[Modern conservative nostalgia] about the ‘50s is fascinating, because […] I think people who do so very selectively pick out what they like about that era. So if you went back and there were traditional gender roles, where the husband works and the wife stays home and takes care of the family — why is that possible? This is an era in which union levels are at an all-time high. This is an era in which the economy is greatly expanded under Eisenhower, the New Deal state, and the top tax bracket is 92-94 percent. There is a lot on the policy side that makes that familial relationship possible that we just don’t think about.

–Kevin Kruse on cafeteria history.

Sorry for the choppy-uppy quote, but the article it comes from is edited… uh. A bit loosely, shall we say?

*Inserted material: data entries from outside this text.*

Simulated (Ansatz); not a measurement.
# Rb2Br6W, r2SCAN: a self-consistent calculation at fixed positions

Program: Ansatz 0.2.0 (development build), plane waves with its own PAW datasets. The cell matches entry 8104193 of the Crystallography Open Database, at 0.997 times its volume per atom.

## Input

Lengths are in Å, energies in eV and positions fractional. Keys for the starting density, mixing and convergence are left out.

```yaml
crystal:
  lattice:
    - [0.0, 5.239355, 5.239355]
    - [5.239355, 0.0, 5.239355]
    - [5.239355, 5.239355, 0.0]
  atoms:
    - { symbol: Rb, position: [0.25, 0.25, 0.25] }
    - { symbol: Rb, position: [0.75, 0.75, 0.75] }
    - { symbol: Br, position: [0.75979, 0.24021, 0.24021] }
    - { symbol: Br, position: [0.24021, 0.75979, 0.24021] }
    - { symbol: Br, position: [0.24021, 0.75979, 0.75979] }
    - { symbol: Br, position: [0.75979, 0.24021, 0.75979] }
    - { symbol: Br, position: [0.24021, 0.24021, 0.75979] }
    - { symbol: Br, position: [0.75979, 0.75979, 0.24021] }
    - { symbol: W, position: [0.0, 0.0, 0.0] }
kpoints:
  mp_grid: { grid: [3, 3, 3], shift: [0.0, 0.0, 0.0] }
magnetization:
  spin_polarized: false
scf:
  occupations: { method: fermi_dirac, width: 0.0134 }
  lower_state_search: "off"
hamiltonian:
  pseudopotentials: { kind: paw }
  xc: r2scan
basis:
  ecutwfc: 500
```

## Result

Basically, Kruse here is saying that modern nostalgia for mid-twentieth century “traditional” gender roles–“man work, wife cook” stuff–ignores all the social conditions that made those roles possible. It even ignores the fact that at the time those social conditions didn’t extend to all families, and those families who didn’t enjoy said conditions were also those least likely to have the sort of 1950s whitebread suburban households we associate with the era. Ref. rural families, poor families, and, in particular, poor families of colour. Women from all of these demographics have pretty much always been in the workforce due to financial or practical necessity.

In other words, you can’t have 1950s style patriarchy without the welfare state to back it up. Go figure.